Does anyone know of a way to decode these values in a Python UDF? We have a use case where we can't run the scala example.

Does anyone know of a way to decode these values in a Python UDF? We have a use case where we can't run the scala example.

Have you looked into the pamqp package? https://github.com/gmr/pamqp
I myself decided to go for the Scala impl, but if you can't go that way, look into the above package.

If someone happends to want to decode AMQP encoded strings in spark (e.g. IoT hub headers), I found that this worked (as long as you know that it is strings, since all it does is ditch the typing information in the first bytes):

def decode_amqp_str(val_col):
  """Amqp adds some bytes of type-metadata. We ditch it and parses the rest as a string"""
  #2147483647:   https://stackoverflow.com/questions/57867088/pyspark-substr-without-length
  return F.substring(val_col, 3,2147483647).cast("string")

If someone happends to want to decode AMQP encoded strings in spark (e.g. IoT hub headers), I found that this worked (as long as you know that it is strings, since all it does is ditch the typing information in the first bytes):

def decode_amqp_str(val_col):
  """Amqp adds some bytes of type-metadata. We ditch it and parses the rest as a string"""
  #2147483647:   https://stackoverflow.com/questions/57867088/pyspark-substr-without-length
  return F.substring(val_col, 3,2147483647).cast("string")
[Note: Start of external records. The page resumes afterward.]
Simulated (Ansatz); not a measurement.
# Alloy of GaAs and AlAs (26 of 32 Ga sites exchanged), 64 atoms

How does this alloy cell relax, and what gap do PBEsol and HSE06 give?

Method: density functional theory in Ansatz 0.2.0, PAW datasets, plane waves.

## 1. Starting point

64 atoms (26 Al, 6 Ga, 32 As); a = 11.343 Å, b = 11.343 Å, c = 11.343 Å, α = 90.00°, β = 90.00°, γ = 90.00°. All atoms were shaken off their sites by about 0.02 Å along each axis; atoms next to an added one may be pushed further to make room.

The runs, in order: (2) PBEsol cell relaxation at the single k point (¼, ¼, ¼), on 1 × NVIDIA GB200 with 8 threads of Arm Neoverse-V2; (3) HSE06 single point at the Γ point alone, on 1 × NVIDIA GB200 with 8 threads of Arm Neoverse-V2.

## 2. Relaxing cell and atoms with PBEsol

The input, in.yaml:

Here are some slightly more robust ones

@udf("string")
def string_from_amqp(val: bytes):
    # See https://docs.oasis-open.org/amqp/core/v1.0/os/amqp-core-types-v1.0-os.html#type-string
    if val == None:
        return None
    match val[0]:
        # An AMQP Null value
        case 0x40:
            return None
        # An AMQP string up to 2^8 - 1 octets worth of UTF-8 Unicode (with no byte order mark)
        case 0xa1:
            return val[2:].decode('UTF-8', 'strict')
        # an AMQP string up to 2^32 - 1 octets worth of UTF-8 Unicode (with no byte order mark)
        case 0xb1:
            return val[5:].decode('UTF-8', 'strict')

    #TODO: maybe this should fail here instead
    return val.hex()

@udf("boolean")
def bool_from_amqp(val: bytes):
    # See https://docs.oasis-open.org/amqp/core/v1.0/os/amqp-core-types-v1.0-os.html#type-boolean
    if val == None:
        return None
    match val[0]:
        case 0x56:
            if val[1] == 0x1: 
                return True
            return False
        case 0x41:
            return True
        case 0x42:
            return False

    #TODO: maybe this should fail here instead
    return None